The Supreme Court on Monday afternoon told lawyers involved in a new case on the constitutionality of a congressional election district in Virginia to file new briefs on whether the case can go forward in the Court. In a one-paragraph order issued along with two other procedural orders after the first Conference in advance of the new Term, the Court questioned whether current and former members of the House had a legal right to pursue their appeal. The Court has not yet agreed to hear the case, but it is in a form that would require the Court to act on it if it were properly filed. At the core of the case of Wittman v. Personhuballah is whether a sprawling District 3 was designed unconstitutionally because of the role that race played in drawing its boundaries. The only House district in Virginia with a majority of minority population, it starts north of Richmond and skips various cities on its way southward into the area around Norfolk and Newport News. It is now represented by a black Democrat, Rep. Bobby Scott. Its form has been described as resembling a “grasping claw.”

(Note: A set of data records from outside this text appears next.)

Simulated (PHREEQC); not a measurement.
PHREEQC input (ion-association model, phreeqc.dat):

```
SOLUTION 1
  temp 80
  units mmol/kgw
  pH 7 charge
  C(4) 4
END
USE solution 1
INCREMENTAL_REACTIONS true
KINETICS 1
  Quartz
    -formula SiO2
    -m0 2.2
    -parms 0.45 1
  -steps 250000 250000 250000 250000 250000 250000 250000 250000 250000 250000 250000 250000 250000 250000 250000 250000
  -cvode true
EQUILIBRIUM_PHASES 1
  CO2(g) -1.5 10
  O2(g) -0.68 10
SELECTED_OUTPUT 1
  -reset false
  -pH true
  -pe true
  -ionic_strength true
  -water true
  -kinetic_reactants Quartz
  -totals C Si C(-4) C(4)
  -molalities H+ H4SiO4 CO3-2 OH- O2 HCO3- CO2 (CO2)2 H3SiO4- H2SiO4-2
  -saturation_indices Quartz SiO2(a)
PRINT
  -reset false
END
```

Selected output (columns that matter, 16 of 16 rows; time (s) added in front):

Ten past and current members of Virginia’s House delegation who had intervened in the case filed by two District 3 voters filed the appeal in the Supreme Court in June — their second attempt to get the case before the Court. A three-judge federal district court has twice nullified the district’s map, finding that race was the predominant and thus forbidden factor in its formation — that is, the map reflected a “racial gerrymander.”
After the first such ruling, and the first appeal, the Supreme Court wiped out the district court’s ruling last March, returning the case to that panel to reconsider in the wake of a then-new ruling by the Justices, in an Alabama case, about racial factors in legislative redistricting. Once again, the district court nullified the plan, and ordered the state legislature to try again.